Superiority of Decoupled Recipe
Naive asymmetric fine-tuning, where the compact query encoder and large document encoder are trained jointly, underperforms HLM by 8–10 P@100. This validates explicit decoupling and sequential transfer: the student absorbs the high-capacity document space via alignment before learning discrimination.
Embedding Space Visualization


Figure 3: Zero-Shot, Aligned, and Contrastive refinement phases showing 2-D projections of embeddings shifting from dispersed (zero-shot) to tightly compatible (aligned), to discriminative (CR) spaces.
Production Deployment and Online Impact
Large-scale A/B tests on Bing Ads live traffic with the pruned HLM model show:
- Revenue +1%
- Impressions +0.6%
- Clicks +0.4%
all while preserving Quick Back Rate and ad defect rates at baseline. This demonstrates that HLM's models are competitive with, and supersede, the production ensemble under strict latency constraints, delivering tangible business and engagement gains.
Practical and Theoretical Implications
HLM establishes a blueprint for deploying strong SLM-based retrieval in latency-critical settings by decoupling representation quality from serving efficiency. The modularity enables transfer of richer teacher signals (larger capacity, oracle features) into compact models, supporting practical scaling to new languages, domains, or tasks. The recipe also ensures compatibility with precomputed document indices, reducing costly recompute cycles and maximizing operational flexibility.
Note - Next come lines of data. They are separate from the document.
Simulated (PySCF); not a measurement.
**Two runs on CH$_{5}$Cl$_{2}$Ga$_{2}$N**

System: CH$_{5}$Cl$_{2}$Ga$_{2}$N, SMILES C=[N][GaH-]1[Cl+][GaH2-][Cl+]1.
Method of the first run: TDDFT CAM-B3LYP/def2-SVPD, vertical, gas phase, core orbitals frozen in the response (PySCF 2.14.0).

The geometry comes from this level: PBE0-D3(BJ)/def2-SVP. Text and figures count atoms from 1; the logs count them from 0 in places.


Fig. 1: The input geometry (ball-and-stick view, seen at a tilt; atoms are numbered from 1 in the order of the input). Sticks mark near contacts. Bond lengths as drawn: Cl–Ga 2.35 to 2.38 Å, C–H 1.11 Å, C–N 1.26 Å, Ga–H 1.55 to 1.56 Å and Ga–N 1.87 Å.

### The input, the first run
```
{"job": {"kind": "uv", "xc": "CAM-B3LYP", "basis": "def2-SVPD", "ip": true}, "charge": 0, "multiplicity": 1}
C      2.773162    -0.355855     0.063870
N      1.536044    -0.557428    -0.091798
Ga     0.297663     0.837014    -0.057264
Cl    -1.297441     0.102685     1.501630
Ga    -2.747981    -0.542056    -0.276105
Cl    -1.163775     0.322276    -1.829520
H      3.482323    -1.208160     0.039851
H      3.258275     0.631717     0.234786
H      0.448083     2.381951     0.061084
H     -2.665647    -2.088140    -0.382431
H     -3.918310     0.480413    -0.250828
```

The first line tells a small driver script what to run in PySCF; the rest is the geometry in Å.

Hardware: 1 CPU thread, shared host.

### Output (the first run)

Theoretically, HLM quantifies the transfer gap and exposes the limits of knowledge distillation across scale and feature axes. The effectiveness of simple ℓ2 embedding regression over more complex distillation objectives suggests the prominence of direct representation space alignment in large dual-encoder architectures.
Future Directions
Opportunities include leveraging stronger teachers (larger SLMs, improved oracle context), optimizing unsupervised alignment objectives, and generalizing the recipe for broader embedding-based tasks (e.g., reranking, matching, or cross-modal retrieval). Further work could also explore automated quality–latency frontier selection and more advanced pruning strategies for extreme compression scenarios without sacrificing precision.
Conclusion
HARNESS-LM demonstrates that careful decoupling of representation transfer, alignment, compression, and task refinement enables high-quality, deployable retrieval models in sponsored search. Extensive empirical results validate the efficacy of the approach, and its modular recipe provides actionable guidance for production retrieval systems where latency, throughput, and cost are paramount. The framework paves the way for practical deployment of next-generation SLM-based retrievers and invites future extensions in scale and task breadth.